I often use df.loc[:,'col'] = arr
to reassign columns rather than df['col'] = arr
. This was a recommended practice to avoid the fact that, prior to Copy-on-Write changes in pandas 2.0, we couldn't guarantee whether a view of copy was returned in various cases, and using df['col']
can sometimes lead to accidental chained assignments and the infamous SettingWithCopyWarning [example].
However, since the changes to inplace operation when setting with .loc and .iloc were implemented in pandas 1.5.0, I've had inconsistent behaviors using df.loc[:,'col'] = new_arr
where the code will execute without any warnings or errors, but the column type is not modified as expected when trying to cast a column to a different datatype.
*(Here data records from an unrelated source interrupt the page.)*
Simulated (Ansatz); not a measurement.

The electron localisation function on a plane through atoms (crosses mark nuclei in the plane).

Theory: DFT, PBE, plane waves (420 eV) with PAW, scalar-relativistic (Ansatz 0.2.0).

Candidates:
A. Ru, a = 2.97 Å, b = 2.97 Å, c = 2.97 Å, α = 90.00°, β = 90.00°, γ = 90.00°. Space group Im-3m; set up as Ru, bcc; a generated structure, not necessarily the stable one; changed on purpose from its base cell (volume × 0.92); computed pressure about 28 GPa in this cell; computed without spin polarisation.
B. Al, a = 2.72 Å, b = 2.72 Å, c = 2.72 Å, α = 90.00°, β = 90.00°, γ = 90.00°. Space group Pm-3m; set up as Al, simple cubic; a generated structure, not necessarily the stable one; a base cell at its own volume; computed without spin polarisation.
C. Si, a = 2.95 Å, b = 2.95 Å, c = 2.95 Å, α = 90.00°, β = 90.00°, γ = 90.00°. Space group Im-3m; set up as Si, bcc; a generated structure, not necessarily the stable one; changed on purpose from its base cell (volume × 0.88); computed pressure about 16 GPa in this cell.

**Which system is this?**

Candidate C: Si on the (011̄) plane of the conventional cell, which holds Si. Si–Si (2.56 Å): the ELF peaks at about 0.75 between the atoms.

For example, I have a dataframe weather_df, which reads in the 'year' column with a dtype of 'float64' (there are missing values that default to NaN).
import pandas as pd
weather_df = pd.read_csv(weather_file)
I want to fill missing values with 0, and cast the column dtype to 'int32' instead.
The following code executes silently, and replaces the NaN values with 0, but does not modify the type (weather_df['year].dtype remains float64) for pandas 1.5+:
weather_df.loc[:,'year'] = weather_df['year'].fillna(0).astype('int32')
Frustratingly, the following code does modify the datatype of the weather_df 'year' column values in pandas 1.5+, despite previously being not recommended practice:
weather_df['year'] = weather_df['year'].fillna(0).astype('int32')
Before the recent changes (1.-1.4), both of these lines made equivalent updates to weather_df. My understanding from the documentation was that both of these lines should continue to work since I am setting the entire column. It should try to do the operation in place first, then fall back to casting when the in-place operation fails due to mismatching types (only because I am replacing the entire column), but that is not happening for .loc[:,'col']
.
The following simplified example reproduces the problem for me...
Version 1.?-1.4
>>> df = pd.DataFrame({'col1':[20.,19.5,21.,24.,23.,22.], 'col2':[2020.,2021.,2022.,2023.,np.nan,2019.]})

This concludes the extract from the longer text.